The Conference Board's consumer confidence index showed a slide to 82.2 in November from an adjusted 85.3 reading in October, missing the estimates of economists surveyed by Briefing.com, who had expected a rise to 86.5.
The news pressured markets for most of the morning, before earnings guidance from Intel (INTC: up $0.44 to $32.31, Research, Estimates) sparked an about-face on the tech-heavy Nasdaq composite.
Speaking at a Credit Suisse First Boston technology conference, the No. 1 chipmaker's chief financial officer said the company is comfortable with guidance for the current quarter.
In addition, Federal Reserve Governor Laurence Meyer gave some hope to investors betting on more interest rate cuts in the near future, saying aggressive action was necessary, including the potential for pushing inflation-adjusted interest rates into negative territory.

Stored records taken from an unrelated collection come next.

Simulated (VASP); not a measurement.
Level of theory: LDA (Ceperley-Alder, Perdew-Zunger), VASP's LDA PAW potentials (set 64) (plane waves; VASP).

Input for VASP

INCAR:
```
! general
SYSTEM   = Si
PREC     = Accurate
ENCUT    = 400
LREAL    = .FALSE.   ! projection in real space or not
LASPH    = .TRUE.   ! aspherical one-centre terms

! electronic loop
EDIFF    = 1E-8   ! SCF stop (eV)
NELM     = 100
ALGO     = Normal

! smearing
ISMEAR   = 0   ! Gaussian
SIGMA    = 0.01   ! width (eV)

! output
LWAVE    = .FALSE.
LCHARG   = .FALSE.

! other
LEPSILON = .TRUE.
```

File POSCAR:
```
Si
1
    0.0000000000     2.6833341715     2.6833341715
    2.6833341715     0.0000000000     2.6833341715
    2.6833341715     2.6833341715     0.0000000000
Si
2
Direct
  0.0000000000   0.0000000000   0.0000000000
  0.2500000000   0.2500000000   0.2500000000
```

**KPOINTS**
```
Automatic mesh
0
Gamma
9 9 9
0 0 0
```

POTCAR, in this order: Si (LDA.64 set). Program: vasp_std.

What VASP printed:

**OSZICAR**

The overnight lending rate for banks currently stands at 2.0 percent after 10 consecutive Fed cuts this year.
But the stab at a recovery on the day was brief, with indexes soon returning to negative territory.
The Dow Jones industrial average fell 110.15 to 9,872.60. The Nasdaq composite was down 5.27 to 1,935.96, and the Standard & Poor's 500 index fell 7.92 to 1,149.50.
"Fluctuation is normal after a run-up. The economic news is not good and it's not going to be good for a while, but we are in recovery mode," Al Goldman, chief market strategist at A.G. Edwards, told CNNfn's Street Sweep.
Asian stock markets finished mostly lower Tuesday, while European bourses closed mixed.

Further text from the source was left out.